April 8, 2016 – Former U.S. Secretary of State Madeleine Albright kicked off the 10th anniversary of Georgetown’s Berkley Center for Religion, Peace and World Affairs yesterday with a lecture on the role of religion in international relations.
Albright, the Michael and Virginia Mortara Distinguished Professor of Diplomacy at Georgetown, addressed the role of religion as a source of conflict as well as a resource for cooperation and reconciliation.
She also drew on her extensive experience as a leading diplomat and scholar and revisited the core themes of her book, The Mighty and the Almighty: Reflections on America, God, and World Affairs (Harper, 2006).
“Issues of religion and world affairs are as salient today as in 2006 when the center was founded,” said Thomas Banchoff, vice president for global engagement and founding director of the Berkley Center. “The 10th anniversary of the Berkley Center is an occasion to discuss these issues, to celebrate a record of accomplishment, and to reflect on the work ahead.”

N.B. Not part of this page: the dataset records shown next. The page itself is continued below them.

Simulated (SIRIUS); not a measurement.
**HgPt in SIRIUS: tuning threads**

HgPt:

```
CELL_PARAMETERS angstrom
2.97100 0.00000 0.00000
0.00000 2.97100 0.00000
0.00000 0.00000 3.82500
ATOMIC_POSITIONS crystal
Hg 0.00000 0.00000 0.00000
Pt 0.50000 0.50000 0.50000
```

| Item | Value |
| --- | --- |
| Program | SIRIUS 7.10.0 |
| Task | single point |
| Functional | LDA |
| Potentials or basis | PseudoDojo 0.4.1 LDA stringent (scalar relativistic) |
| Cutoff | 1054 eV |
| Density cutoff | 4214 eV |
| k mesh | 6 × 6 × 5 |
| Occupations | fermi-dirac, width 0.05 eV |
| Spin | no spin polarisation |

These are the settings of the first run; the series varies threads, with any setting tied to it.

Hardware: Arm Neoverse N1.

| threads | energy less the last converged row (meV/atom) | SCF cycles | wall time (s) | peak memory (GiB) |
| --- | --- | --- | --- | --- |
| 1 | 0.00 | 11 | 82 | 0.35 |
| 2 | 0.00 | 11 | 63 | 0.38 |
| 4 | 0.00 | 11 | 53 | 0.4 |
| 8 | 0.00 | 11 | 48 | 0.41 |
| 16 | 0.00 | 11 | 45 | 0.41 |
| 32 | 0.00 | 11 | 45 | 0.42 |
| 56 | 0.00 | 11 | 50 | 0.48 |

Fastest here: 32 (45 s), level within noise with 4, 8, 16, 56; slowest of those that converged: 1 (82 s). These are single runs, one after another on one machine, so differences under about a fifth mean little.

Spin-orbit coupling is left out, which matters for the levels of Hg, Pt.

The anniversary celebration continued today as Georgetown President John J. DeGioia and best-selling author and leading Abrahamic religions expert Karen Armstrong talked about her work and what universities can do to foster interreligious dialogue and combat religion-based violence.
The discussion was a part of a daylong symposium, “Rethinking Religion and World Affairs,” with scholars and thought leaders exploring key themes to its work over the last decade.